Path: utzoo!utgpu!news-server.csri.toronto.edu!rpi!think.com!zaphod.mps.ohio-state.edu!uakari.primate.wisc.edu!aplcen!jhunix!ins_atge
From: ins_atge@jhunix.HCF.JHU.EDU (Thomas G Edwards)
Newsgroups: comp.ai.neural-nets
Subject: Re: State of the Art Feed-Forward Network Training Algorithms
Summary: CG etc
Message-ID: <8412@jhunix.HCF.JHU.EDU>
Date: 18 May 91 03:24:18 GMT
References: <AJ3U.91May17010658@opal.cs.virginia.edu> <1991May17.090435.9180@fwi.uva.nl> <GREENBA.91May17100557@gambia.crd.ge.com>
Organization: The Johns Hopkins University - HCF
Lines: 36

In article <GREENBA.91May17100557@gambia.crd.ge.com> greenba@gambia.crd.ge.com (ben a green) writes:
>In article <1991May17.090435.9180@fwi.uva.nl> smagt@fwi.uva.nl (Patrick van der Smagt) writes
>   aj3u@opal.cs.virginia.edu (Asim Jalis) writes:
>   >What is the state of the art in training feed-forward networks.

>   I myself haven't used error back-propagation for over a year, but CG
>   instead.  It sizzles.

>My implementation of CG trained to 90% on this problem in 1676 presentations
>of the training set. That's a factor of 89 faster than backprop.

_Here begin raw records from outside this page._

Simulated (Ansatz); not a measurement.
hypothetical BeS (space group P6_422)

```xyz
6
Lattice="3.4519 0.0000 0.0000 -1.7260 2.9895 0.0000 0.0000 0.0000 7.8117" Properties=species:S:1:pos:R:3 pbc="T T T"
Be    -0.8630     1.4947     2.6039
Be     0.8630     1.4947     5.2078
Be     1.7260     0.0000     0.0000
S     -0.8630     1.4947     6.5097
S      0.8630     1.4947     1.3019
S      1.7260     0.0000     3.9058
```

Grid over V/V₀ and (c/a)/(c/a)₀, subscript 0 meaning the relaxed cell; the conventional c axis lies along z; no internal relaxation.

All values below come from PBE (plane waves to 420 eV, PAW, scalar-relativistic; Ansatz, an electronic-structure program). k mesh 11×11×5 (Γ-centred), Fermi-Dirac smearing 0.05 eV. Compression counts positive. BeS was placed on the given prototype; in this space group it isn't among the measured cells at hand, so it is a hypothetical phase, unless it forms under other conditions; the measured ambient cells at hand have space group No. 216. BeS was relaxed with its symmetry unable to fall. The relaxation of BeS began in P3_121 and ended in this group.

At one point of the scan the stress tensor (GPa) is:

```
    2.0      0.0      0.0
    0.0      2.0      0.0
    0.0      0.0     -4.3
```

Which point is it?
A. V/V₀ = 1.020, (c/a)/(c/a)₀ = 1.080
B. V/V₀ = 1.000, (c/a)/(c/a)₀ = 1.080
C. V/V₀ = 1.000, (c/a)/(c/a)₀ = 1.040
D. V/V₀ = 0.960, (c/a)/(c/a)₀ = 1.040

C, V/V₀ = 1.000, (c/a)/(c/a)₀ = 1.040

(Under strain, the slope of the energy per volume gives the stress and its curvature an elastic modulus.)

I think it is important to point out that backpropogation refers to
a method of developing the error gradient w.r.t the weights.
One might use simple gradient descent, steepest descent w. linesearch,
CG (which really rocks when properly done), or modified Newton Methods
(which can go even faster than CG, but not by a heck of alot).

Someone at Oregon Graduate Institute used to have a good CG program
avaliable via anonymous ftp.  I have used that implementation, and
it was exceedingly fast.  Yes, you'd find local minima in small problems,
but in most normal size problems there were none.

I would reccommend that people interested in training NNs look into
Cascade-Correlation (Fahlman, TR available on cheops.cis.ohio-state.edu
in /pub/neuroprose I believe).  It builds up a network with a minimal
number of hidden units (relatively minimal, I don't think it is 
optimally minimal), and all learning is done on a single layer of
weights at a time, so no nasty backprop pass.  It is exceedingly
fast, especially if you use something better than simple gradient
descent on the correlation and error minimization.

Cascade-Correlation has recently been extended to recurrent nets,
and I plan to see how it works on a sun activity predictor over the
next 3 months.

-Thomas Edwards